Want to increase your lockout strength for heavier presses? Want bigger triceps? These ten exercises will give you both. Bonus: Most of these are joint and elbow friendly.

1 – Push-Up on Kettlebells

This variation works by increasing the stability challenge and increasing the range of motion. Doing push-ups on kettlebells also feels better on your wrists. Most lifters' wrists are taking a beating already, so this is a nice change.

Programming should involve more of a strength-endurance emphasis of 15-plus reps per set, but you could add additional loading (weight vest etc.) and work on submaximal strength in the 6-8 rep range.

2 – Kettlebell Triceps Extension

Triceps extensions are nothing new, but using kettlebells alters the positioning of the load, making this version more joint friendly. I've seen athletes that complain of elbow pain with the dumbbell version, but have zero issues when switching to kettlebells.

Sets and reps: 3-4 x 10-15.

3 – Dip Lockout

If you have elbow or shoulder pain when doing regular dips (as 50 percent of T Nation readers reported in a recent Instagram poll) try this concentric-only variation.

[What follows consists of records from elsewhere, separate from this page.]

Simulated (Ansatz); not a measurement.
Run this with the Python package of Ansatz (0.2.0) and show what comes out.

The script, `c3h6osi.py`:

Start from a dead stop every rep. After a solid lockout and squeeze at the top, just drop back down. There's no eccentric or negative action, and by negating the stretch of the front delts you're able to train extension without the flare-ups.

Sets and reps: 3 x 6-10.

4 – Dumbbell Floor Press with Neutral Grip

This variation strengthens the top range of your press much like its barbell counterpart. But for pain-free performance, it's tough to beat dumbbells.

Even though there's less range of motion with a floor press, leg drive is removed, so you'll probably be using about 10 percent less weight than your standard bench press.

The neutral grip is better for keeping the glenohumeral joint centrated and thus decreasing stress on the front delt. This variation is going to stress all three heads of the triceps group.

Sets and reps: 4-5 x 6-10.

5 – JM Press Off Pins

Why is this variation effective? It places a great deal of stress on the lateral head of the triceps.

Sets and reps: 5-6 x 6-8, performed once per week.

6 – Incline Tate Press

This variation stresses the lateral head of your triceps as well as the anconeus.

Do this with lighter loads for higher reps. Go too heavy and it becomes easy to cheat by turning it into more of a standard press than an extension.

Sets and reps: 3-4 x 12-15.

7 – Half-Kneeling Bottoms-Up Kettlebell Press

While used mostly for prehab or rehab, this one also helps you indentify asymmetries from left to right. You may notice imbalances even when using modest weight.

I've seen some athletes easily perform the prescribed reps on one side and struggle to perform them on the other side. If this is the case for you, it's time to drop the weight and focus on relearning better motor patterns.

Sets and reps: 3-4 x 5-6 per side.

8 – Overhead Kettlebell Carry

For strength work, perform 4-5 rounds of 90 feet. Rest 60-90 seconds between rounds.

9 – Safety-Squat Bar Overhead Press Off Pins

If you have access to a safety-squat bar, this one is a must. While you can perform this with a standard straight bar, the effect just isn't the same.

Go for sets of 5-8, setting the pins at chest, eye, or forehead level.

10 – Bench Press Off Pins Against Bands

This is an incredible exercise to build absolute strength. You can progressively build to a 1-rep max or use the submaximal method and build to a 3-6RM using a dead stop on each rep.

This can be performed from a variety of heights with a variety of grips, but for building the triceps stick with a medium or close grip. Since you're starting from the bottom, you can strategically target individual sticking points and adjust pin height to align with your individual limitations.

This works with a regular barbell or a football bar as shown in the video.